Dremio parallel job execution

Hi all
I am having some trouble with understanding the execution of minor fragments.
I am attaching a visualization plan below. There are two leaf branches. Is the execution of minor fragments in leaf branches are parallel? after these processes, from unionAll, is the execution sequential?

@JoiceJacob Kindly send us the profile and we can explain, it does seem like your query was planned in a single phase and that means it was all the way single threaded, not sure where you see parallel threads in the scan

@balaji.ramaswamy
Here is the job profile :
8b053f4d-c8e5-4955-8a7e-14eb1e3e3eef.zip (16.7 KB)
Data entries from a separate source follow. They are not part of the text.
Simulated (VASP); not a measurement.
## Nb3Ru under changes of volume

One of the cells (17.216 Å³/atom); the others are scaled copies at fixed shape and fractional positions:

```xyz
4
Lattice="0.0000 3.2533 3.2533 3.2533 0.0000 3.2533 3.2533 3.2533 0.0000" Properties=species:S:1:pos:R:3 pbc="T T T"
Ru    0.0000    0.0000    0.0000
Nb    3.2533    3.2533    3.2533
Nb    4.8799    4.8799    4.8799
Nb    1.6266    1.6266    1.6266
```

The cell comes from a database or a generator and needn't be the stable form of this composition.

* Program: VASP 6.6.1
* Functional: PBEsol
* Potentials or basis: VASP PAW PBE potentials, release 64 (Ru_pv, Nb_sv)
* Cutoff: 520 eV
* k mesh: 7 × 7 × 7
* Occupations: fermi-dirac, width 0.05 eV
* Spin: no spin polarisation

@JoiceJacob Your entire query was planned in a single phase so it was all the way single threaded, this is because you had very less rows in JDBC scan and zero rows on your PARQUET_SCAN

@balaji.ramaswamy
Thank you for your response.
As you suggested I have executed the query with more data. The visualization plan and the job profile generated are attached below.


Job profile:
e9cddd73-440f-462b-96a6-9ed4ffbff934.zip (35.0 KB)

I am also attaching another visualization plan and the job profile.


Job profile:
bfc14e40-7080-45a4-a52d-ed3e27fc3e5e.zip (57.6 KB)

Is the execution of minor fragments in leaf branches are parallel in both cases?

@JoiceJacob Irrespective of number of rows JDBC_SCAN is always single threaded. Other than this I see HASH_AGG phase is multi-threaded, what is the real issue here?

@balaji.ramaswamy
I will elaborate my doubt.
From the above visualization plan there are two JDBC scan.

  • Are both JDBC scans running in parallel?
    or

  • After the completion of one JDBC scan, the other JDBC scan is executed.

  • Same like the JDBC scan, are parquet scan running in parallel or one after another?

@JoiceJacob

Are both JDBC scans running in parallel? Yes
Same like the JDBC scan, are parquet scan running in parallel or one after another? Yes

There will be some CPU slicing based on the number of parallel threads in the scan (only for Parquet scan)

Hi @balaji.ramaswamy ,

We did some testing for HashJoin case, seem the two scans are always running one by one.

I think the pros to run one by one is it will not run another if the first one data is zero.

But is there any config to let them run in parallel?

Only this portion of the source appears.